Election 2015 Scotland

Election 2015: Labour's Ed Balls lays out differences with SNP

Ed Balls and Jim Murphy
Image caption Scottish Labour leader Jim Murphy was joined on the campaign trail in Scotland by Ed Balls

Labour's Ed Balls has claimed there is a stark choice between a road to a second referendum with the SNP or to a fairer economy with his party in power.

But SNP leader Nicola Sturgeon insisted her party could be trusted and the general election was not a mandate for another independence referendum.

Lib Dem Charles Kennedy said he did not see the necessity of a Labour-SNP deal.

And Scottish Conservative leader Ruth Davidson said voters needed to know what deals might be done.

A new TNS poll published on Monday put support for the SNP at 54%, up two percentage points from the previous TNS poll, which was published on 13 April.

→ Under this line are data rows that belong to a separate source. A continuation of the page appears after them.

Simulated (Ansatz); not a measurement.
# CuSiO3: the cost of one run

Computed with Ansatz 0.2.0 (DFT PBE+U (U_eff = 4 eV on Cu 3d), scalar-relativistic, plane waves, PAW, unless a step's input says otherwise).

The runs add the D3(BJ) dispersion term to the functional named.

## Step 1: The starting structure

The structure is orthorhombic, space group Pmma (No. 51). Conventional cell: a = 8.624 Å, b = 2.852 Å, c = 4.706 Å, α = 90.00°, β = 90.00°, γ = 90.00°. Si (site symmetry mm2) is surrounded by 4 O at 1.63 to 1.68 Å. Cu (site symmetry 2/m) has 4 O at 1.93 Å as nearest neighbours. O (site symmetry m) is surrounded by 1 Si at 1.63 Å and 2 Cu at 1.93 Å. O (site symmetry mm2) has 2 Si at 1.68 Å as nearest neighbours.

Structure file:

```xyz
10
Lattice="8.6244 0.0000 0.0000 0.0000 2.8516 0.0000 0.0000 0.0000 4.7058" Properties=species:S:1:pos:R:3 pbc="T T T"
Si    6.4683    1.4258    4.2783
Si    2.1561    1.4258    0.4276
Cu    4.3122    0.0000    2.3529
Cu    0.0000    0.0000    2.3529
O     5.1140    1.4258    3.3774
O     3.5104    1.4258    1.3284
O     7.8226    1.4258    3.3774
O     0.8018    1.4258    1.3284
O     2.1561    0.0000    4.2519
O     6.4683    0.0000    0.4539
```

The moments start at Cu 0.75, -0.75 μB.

The latest poll had Labour on 22%, down two percentage points. Support for the Conservatives remained unchanged at 13%, while the Liberal Democrats remained on 6%, the Scottish Greens were down one percentage point at 2%, and UKIP were up one percentage point to 2%.

The poll of 1,003 adults in Scotland was conducted between 1 and 19 April, and is the latest in a series to suggest the SNP holds a large lead over Labour in Scotland.

It was published as Mr Balls, who was the shadow chancellor in the last parliament, was in Scotland campaigning with Scottish Labour leader Jim Murphy.

In a speech in Glasgow, Mr Balls said Labour had "consistently" said there would be no coalition or any other deal with the SNP if the election resulted in a hung parliament.

Image caption SNP leader Nicola Sturgeon took a cookery lesson during a visit to Kilmarnock

He said the SNP wanted "something fundamentally different" to Labour's manifesto.

Mr Balls added: "We want to show, not by setting Scottish nationalism against English nationalism, but to show we can all work together and have a stronger and fairer future together and the SNP don't want that.

"If Scotland elects Labour MPs they will spend every day working to make things better for working class people.

"We know that SNP MPs will spend every day working for another referendum."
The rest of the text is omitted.